Hilton’s lawyer, Dan Packard, told The Post Millennial that “no person can falsely accuse an academic rival of sexual harassment in a deliberate attempt to silence that rival and then successfully hide behind the First Amendment.  ‘Free speech’ can never be used as a sword to silence academic discussion and debate.”

An article published in Reason heavily questions the way Prause framed her claims of sexual harassment. Interviewed for that article, “UCLA law professor Eugene Volokh, a First Amendment specialist, questions Prause’s ‘novel and pretty dangerous’ definition of sexual harassment.” In the context of her complaint, it reads as if all criticism of her scientific work has been reconstructed as an attack on her as “a female scientist.”

But the second lawsuit moves well beyond an academic dispute.

The founder of NoFap.com, Alexander Rhodes, states in his lawsuit that he was caught in the crosshairs after he was featured in a July 6, 2016, New York Times article called “Internet Porn Nearly Ruined His Life. Now He Wants To Help.” Two days after publication, Prause and a colleague, Dr. David Ley, appear to ridicule Rhodes on Twitter and, in a now-deleted tweet, Prause described Rhodes as a “neckbeard.”

Rhodes’ statement of claim says the harassment escalated two years after this event when he alleges Prause began publicly accusing him of stalking and threatening her – an allegation which he denies. In an affidavit Rhodes states “I would never willingly subject myself to unnecessary communication with Dr. Prause.”
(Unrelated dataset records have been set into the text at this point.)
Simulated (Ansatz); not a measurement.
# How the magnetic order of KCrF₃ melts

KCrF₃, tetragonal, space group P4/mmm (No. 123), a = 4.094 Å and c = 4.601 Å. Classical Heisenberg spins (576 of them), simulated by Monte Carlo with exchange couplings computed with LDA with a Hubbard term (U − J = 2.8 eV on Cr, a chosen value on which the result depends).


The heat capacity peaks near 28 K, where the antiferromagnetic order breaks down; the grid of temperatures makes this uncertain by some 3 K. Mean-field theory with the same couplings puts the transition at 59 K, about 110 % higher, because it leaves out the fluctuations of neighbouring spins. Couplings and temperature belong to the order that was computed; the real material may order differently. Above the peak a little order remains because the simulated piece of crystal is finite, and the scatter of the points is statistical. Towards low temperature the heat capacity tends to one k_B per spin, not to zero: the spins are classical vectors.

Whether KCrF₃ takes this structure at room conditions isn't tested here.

Prause has also publicly alleged that she filed FBI complaints against both Rhodes and Gary Wilson but in both cases, an FOI filed by the accused failed to produce any evidence of the reports. On the other hand, Wilson has posted evidence on his website that he filed a complaint against Prause after speaking with an FBI agent in December 2018.

The legal system is still struggling to determine where free speech crosses the line into actionable defamation in online disputes. The question of who “started it” can lead to an endless rabbit hole in which all involved are accused of “sock puppetry” (creating multiple fake usernames) and online mobbing. Most certainly, things have gone too far when employers are being contacted, lawsuits are being filed in court, and it starts to involve the FBI.

Dr. Prause recently tweeted that she reported a fundraiser aimed at helping Rhodes raise money for his legal bills. Prause alleges, despite the existence of the lawsuit, that this fundraiser is fraudulent.

While Rhodes’ personal Twitter account has been set to private, the NoFap account tweeted their astonishment over these events saying “This is like the alcohol industry trying to take down Alcoholics Anonymous.”

Rhodes’ lawyer Andrew Stebbins provided The Post Millennial with the following statement:

“Mr. Rhodes is and always has been an eager and willing participant in the provocative debate surrounding pornography addiction, and is openly receptive of honest and fair criticism of his work, views, and opinions. He will not, however, tolerate malicious personal attacks from those who seek to discredit, disparage and otherwise injure him through false statements designed to assassinate his character and reputation. This case is brought solely in response, and properly limited in scope, to such attacks.”

In a recent Vice article, Prause is quoted saying “”Alexander Rhodes and NoFap’s lawsuit has no merit nor do his libelous and unfounded assertions regarding me, my character, or my business,” adding that Rhodes is “entitled to his opinions, however he is not entitled to spread complete falsehoods about me to profit himself and silence speech.”

The author of the same Vice article then goes on to call NoFap’s principles “slippery,” and attempts to link Rhodes to white supremacists by citing an April 2016 interview with Gavin McInnes, founder of the Proud Boys, despite that group being founded many months later. Ironically, McInnes was a co-founder of Vice and thus has a much stronger connection to their own publication than to Alexander Rhodes or NoFap.

And, in a way, that leads us back to the original question: To fap or not to fap?

For the thousands of people, both men and women, who are asking themselves that very question, it is doubtful that mockery and insults from pornography supportive researchers will stop them from visiting the websites, like NoFap and Your Brain On Porn, who take their concerns more seriously.

The academic battle over whether or not their problem is technically an addiction is less important to them then getting help to change a habit they feel is destroying their lives.